Question

A rectangular hole is to be cut in a wall for a vent. If the perimeter of the hole is 112 in. and the length of the diagonal is a​ minimum, what are the dimensions of the​ hole? Let the length and width of the hole be x and​ y, respectively, and let the length of the diagonal be D. Find an equation that describes the quantity to be minimized. Upper D squared equals x squared plus (56 minus x )squared ​(Type an​ equation.) The length of the diagonal is a minimum when the hole is 28 in. by 28 in.

Answer 1

To find the dimensions of the rectangular hole with the minimum length of the diagonal, set up an equation based on the given information and find the derivative to solve for the minimum. The hole dimensions for the minimum length of the diagonal are 28 in by 28 in.

Step-by-step explanation:

To find the dimensions of the rectangular hole with the minimum length of the diagonal, we can set up an equation based on the given information. Let's assume the length of the hole is x and the width is y.

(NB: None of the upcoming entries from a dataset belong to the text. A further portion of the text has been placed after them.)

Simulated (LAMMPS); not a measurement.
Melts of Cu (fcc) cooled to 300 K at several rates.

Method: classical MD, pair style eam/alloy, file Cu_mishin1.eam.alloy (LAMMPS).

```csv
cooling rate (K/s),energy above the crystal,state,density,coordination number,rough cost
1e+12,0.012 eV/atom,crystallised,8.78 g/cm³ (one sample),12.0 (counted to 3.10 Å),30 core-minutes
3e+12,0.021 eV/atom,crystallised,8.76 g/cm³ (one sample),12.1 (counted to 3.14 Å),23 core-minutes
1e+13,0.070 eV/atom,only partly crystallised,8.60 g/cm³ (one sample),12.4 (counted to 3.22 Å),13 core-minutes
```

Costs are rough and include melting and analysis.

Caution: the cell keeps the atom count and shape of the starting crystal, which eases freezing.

We know that the perimeter of the hole is 112 in, so we can write the equation: 2x + 2y = 112.

Additionally, we can use the Pythagorean theorem to relate the length of the diagonal D to the length and width of the hole: D^2 = x^2 + y^2.

To find the dimensions for the minimum length of the diagonal, we can find the derivative of the equation D^2 = x^2 + y^2 and set it equal to 0.

After solving the equation, we find that the hole is 28 in by 28 in.

Answer 2

D = √ (2x² -112x + 3136

Step-by-step explanation:

From problem statement we have:

Perimeter of the hole P = 112 in

length of the hole x

wide of the hole y

Perimeter is by definition P = 2*x + 2*y so y = [( P - 2* x)] ÷ 2

y = ( P - 2*x ) ÷ 2 and P = 112 in

y = ( 112 - 2*x) ÷ 2 ⇒ y = 56 - x (1)

Triangle ABC (see attached file) is straight in A. Then diagonal D is:

D² = x² + y² from equation (1) D² = x² + ( 56 - x )²

Solving: D² = x² + 3136 + x² - 112*x ⇒ D² = 2*x² - 112*x + 3136

Finally D = √ (2x² -112x + 3136